Grade 8 Humanities: Innovation in Government
The curriculum begins by engaging innovators in the concept of what drives human innovation. We will explore the beginnings of US democracy through primary sources and then focus on what happens when democracy is dismantled during the Weimar Republic, Nazi Germany, and the Holocaust. NEIA innovators will have the opportunity to practice writing across many genres and become comfortable with revising as a core skill connected to strong communication skills. Innovators will also be empowered to integrate their learning across disciplines and look at civic dilemmas through a variety of perspectives. Sources include Night by Elie Wiesel, Parallel Journeys by Eleanor Ayer, and Project 1065 by Alan Graetz. We will be using multiple readings from Facing History and Ourselves.
Upper School Course Descriptions
Grade 9 Humanities: Literacy Workshop
To engage in the Human-Centered Design process and apply effective strategies for community impact, innovators need to understand why and how humans communicate through literacy. Humanities 9 develops competent writers, readers, and communicators as the innovators consider the value of those in the human experience. As writers, innovators will understand why writing is an important life skill while following the writing process: prewriting, drafting, revising, editing, and publishing. They will hone their skills by responding to a variety of rhetorical situations, including integrated writing tasks in NEIA’s other subject areas. The innovators will actively read, engage with, and respond to an array of texts. The texts (which include literature, nonfiction, media, art) will be drawn from I.D.E.A.S., literary, historical, global, and social justice lenses. Texts may include Tales from the Whispering Basket by Larry Spotted Crow Mann, Wolf By Wolf by Ryan Graudin, The Immortal Life of Henrietta Lacks by Rebecca Skloot, and I Am Malala: How One Girl Stood Up for Education and Changed the World by Malala Yousafzai. Innovators will also partake in the ‘World of Seven Billion’ video project, and they will craft “This I Believe” essays/speeches (based on the NPR model) and deliver them publicly.
Grade 10 Humanities: Global Topics
For effective use of the Human Centered Design and positive impact on others, innovators must nurture and deepen their capacity for empathy. Humanities 10 examines the impact on human lives of decisions made in global historical and current societal systems. The overarching themes will be colonialism, rebellion, activism, and personal, purposeful action. Each theme will be viewed through a spectrum of lenses through history, including examining varied mediums of expression. Perspective-taking, as well as individual and collective responsibility, will be core to the course in writing, projects, and communications. Innovators will follow the writing process and develop clarity, organization, word choice, and style. Proper MLA research citation process (in-text citations and Works Cited) will be emphasized. Writing tasks will include integration with NEIA’s other subject areas as part of emphasizing writing as a life skill. Texts may include Things Fall Apart by Chinua Achebe, Are Prisons Are Obsolete? by Angela Davis, They Called Us Enemy by George Takei, and The Stranger by Albert Camus.
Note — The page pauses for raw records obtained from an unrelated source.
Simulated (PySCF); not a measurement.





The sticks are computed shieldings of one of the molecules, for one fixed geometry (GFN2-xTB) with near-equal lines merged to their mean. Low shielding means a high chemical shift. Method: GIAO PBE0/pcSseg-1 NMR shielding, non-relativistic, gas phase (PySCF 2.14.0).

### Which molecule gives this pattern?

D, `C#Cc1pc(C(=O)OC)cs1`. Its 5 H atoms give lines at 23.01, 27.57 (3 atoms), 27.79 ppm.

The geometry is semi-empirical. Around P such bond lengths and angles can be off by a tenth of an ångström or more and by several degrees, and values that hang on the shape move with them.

Grade 11 Humanities: American Studies
Grade 11 Humanities will take a multicultural approach to examine historical and social events that have defined the United States. Our investigation will strive to understand the diverse peoples, societies, institutions, and cultures of the United States. The Essential Question is, “What does it mean to be a citizen of the US?” The units will focus on the origins of the United States and the culture of conquest; the Constitution as a founding document; the rise of a nation through the lens of immigration during the Progressive Era; Civil Rights; and how social movements for freedom have shaped our American identity. There will be two major research projects: one that explores an innovator’s family history and another that connects to a passion in American history, architecture, design, and ingenuity. Resources for the class will include An Indigenous People’s History of the United States, primary sources, Jazz and folk music, and art.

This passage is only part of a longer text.